Nintendo has added a new title for Switch Online, that may seem mundane, but is actually monumental, particularly because it’s happening this year.
They made this announcement on Twitter:
“A puzzle classic returns!
Tetris® for NES comes to Nintendo Switch Online on 12/12!”
As reported by GoNintendo, Nintendo of Japan has also announced a Tetris 99 Maximus Cup to meet the occasion. As this usually goes, Nintendo will announce the same Maximus Cup for the rest of the world in the coming days.
We won’t review the entire history of Tetris here, but the version that came to the NES in 1989 has an interesting history for itself.
When Tetris first got released in different platforms around the world, the game’s intellectual property rights were under a dark legal cloud. Game developer BPS released one such version for the Famicom in 1988.
BPS’ owner, Henk Rogers, successfully convinced Nintendo president Hiroshi Yamauchi that they needed to license the game as a can’t-miss international hit. Rogers then went to the Soviet Union and won the rights for the game on Nintendo’s behalf.
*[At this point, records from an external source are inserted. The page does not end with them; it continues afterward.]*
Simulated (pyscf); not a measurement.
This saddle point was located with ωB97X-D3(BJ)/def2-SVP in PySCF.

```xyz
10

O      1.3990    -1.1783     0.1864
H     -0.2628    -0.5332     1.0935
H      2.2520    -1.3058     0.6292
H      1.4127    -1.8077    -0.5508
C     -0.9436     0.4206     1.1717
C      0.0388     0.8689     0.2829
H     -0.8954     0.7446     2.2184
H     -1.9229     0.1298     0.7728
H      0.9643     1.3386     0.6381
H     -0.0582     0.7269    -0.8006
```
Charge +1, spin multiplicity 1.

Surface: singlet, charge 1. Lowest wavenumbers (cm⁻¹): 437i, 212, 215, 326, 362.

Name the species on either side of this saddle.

Nintendo first published Tetris as the pack-in title for the Game Boy in 1988. However, in 1989, Tengen, AKA Atari Games, made a Tetris game for the NES that was not authorized by Nintendo.
Atari Games already made an arcade version of Tetris, and naturally, they wanted to bring the game to what was the most successful home console of the time. At the same time, they were also feuding with Nintendo of America.
And so Atari came up with a technical workaround to publish games that would run on the NES, without working with Nintendo. They had published a few other games already, but Tetris being the cash cow that it was, was the last straw.
Nintendo successfully sued Atari Games, as the official licensee for the Tetris IP, and they were able to get all copies of this game pulled from shelves. Ironically, this version of the game is now best known as a popular ROM to be included in many Famiclones, and later, just spread on its own online.
Nintendo’s version of Tetris for the NES came to North America in 1989, and then came to Europe in 1990. Developed by Nintendo R&D1, it is ironically known for its many programming peculiarities, though Nintendo’s own developers have not talked much about its development.
While many gamers will tell you that the Atari Games version of Tetris is actually better, the R&D1 version of Tetris has become more important today. This is the version of the game that speedrunners and the competitive community have latched onto as one of, if not the most, popular versions to play.
We reported on preteen Tetris record holder Blue Scuti meeting Henk Rogers and the game’s original creator, Alexei Pajitnov, at the start of this year. Tetris players were chasing the record Blue Scuti reached for the last 40 years, because R&D1’s Tetris was so strange that the community kept changing the rules on how to ‘beat’ it.
So, this Switch Online release is more than just another nostalgia run for older Nintendo fans. We may be reporting on Blue Scuti and other competitive Tetris players breaking Tetris records on Switch Online in the coming years.
But for most of us, we can just enjoy playing Tetris, the old fashioned way, in the strange way that R&D1 made it. You can download Tetris on the NES app as an update this coming December 12.